The new BMW M4 is the latest to join the ranks of the modern sports car. What does that mean? It means heavily turbocharged engines, mostly automatic transmissions, mostly all-wheel drive, high on tech but light on feel, and a high price tag to match. The BMW M4 sits alongside the Mercedes-AMG C63, Audi RS5, and Alfa Romeo Giulia Quadrifoglio as part of their ranks. However, a new sports car is going to hit the market soon that doesn’t exactly fit into that same box and will serve as a refreshing throwback to sports cars of old — the Lotus Emira.
Lotus is in the middle of a bit of a resurgence. The usually financially-challenged British sports car brand received a huge monetary shot in the arm, thanks to its new parent companies Geely and Proton. With that new money, it’s been developing a few new cars. One of which is the all-electric Lotus Evija supercar. The other, and arguably more important, is the Lotus Emira, which is a much cheaper, much less powerful, but far more interesting lightweight sports car.
The Lotus Emira made its official debut at the Goodwood Festival of Speed and, in just that short time, received several pre-orders. In fact, there are already over 2,000 pre-orders for the Emira, which is a lot for a small brand like Lotus. Naturally, enthusiasts are exciting.
And they should be. The Emira is a mid-engine, two-door, lightweight sports car that weighs just over 3,000 lbs (just under 1,500 kg) and is offered with a choice of two different engines, rear-wheel drive, and a manual gearbox. The base engine, a familiar supercharged 3.5 liter Toyota-sourced V6 with 400 horsepower, will come with either a six-speed manual or six-speed automatic.
However, there will also be a turbocharged 2.0 liter four-cylinder sourced from AMG, which is essentially the same engine as in the A45 S, but that will only get a dual-clutch auto. The AMG engine will only make around 360 horsepower but it will be considerably lighter, with quicker shifts. Regardless of engine, power goes to the back.
There’s no official word on pricing for the new Lotus Emira for the U.S. market but expect it to be priced similarly to the BMW M4 Competition. If the Emira costs M4 money, it will be very interesting for customers in that price bracket. On one hand, they’ll have the choice between a BMW M4 Competition, which is faster but far more predictable, or a proper lightweight mid-engine sports car from Lotus.

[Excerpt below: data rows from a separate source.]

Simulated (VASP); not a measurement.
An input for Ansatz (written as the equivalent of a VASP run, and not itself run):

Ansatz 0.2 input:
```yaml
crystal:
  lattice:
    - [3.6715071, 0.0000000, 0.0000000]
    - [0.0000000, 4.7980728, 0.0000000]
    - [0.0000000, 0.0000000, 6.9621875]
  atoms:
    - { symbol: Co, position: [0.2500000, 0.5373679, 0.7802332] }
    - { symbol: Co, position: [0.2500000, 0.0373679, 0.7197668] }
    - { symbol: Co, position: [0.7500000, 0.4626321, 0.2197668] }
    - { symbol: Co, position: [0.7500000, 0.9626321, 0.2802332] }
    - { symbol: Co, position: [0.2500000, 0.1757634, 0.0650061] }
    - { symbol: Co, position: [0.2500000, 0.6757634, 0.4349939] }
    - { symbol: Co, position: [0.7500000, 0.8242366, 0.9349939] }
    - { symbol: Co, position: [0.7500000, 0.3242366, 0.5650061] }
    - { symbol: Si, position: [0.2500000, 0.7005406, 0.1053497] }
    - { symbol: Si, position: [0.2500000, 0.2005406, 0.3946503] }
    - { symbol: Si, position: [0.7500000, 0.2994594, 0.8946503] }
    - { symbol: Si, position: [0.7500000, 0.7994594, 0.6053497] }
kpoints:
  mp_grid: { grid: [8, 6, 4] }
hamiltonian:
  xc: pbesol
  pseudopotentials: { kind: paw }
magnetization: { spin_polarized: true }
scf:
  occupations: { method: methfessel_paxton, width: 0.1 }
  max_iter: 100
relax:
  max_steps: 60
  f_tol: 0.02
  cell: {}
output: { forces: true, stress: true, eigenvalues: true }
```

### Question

Of course, there are going to be reliability concerns, dealer network (or lack thereof) issues, and quality complaints with the Lotus Emira, as there always have been with the famed British brand. But as anyone who’s ever driven a Lotus will tell you, its cars are worth their issues, as nothing handles, steers, or drives quite as sweetly as a Lotus.
If the Emira can deliver the goods at a price that competes with BMW’s M4, Audi’s RS5, and AMG’s C63, it’s going to be a very tough competitor. Hopefully Lotus can pull it off because the world is just a better place when there are good Lotus in the world.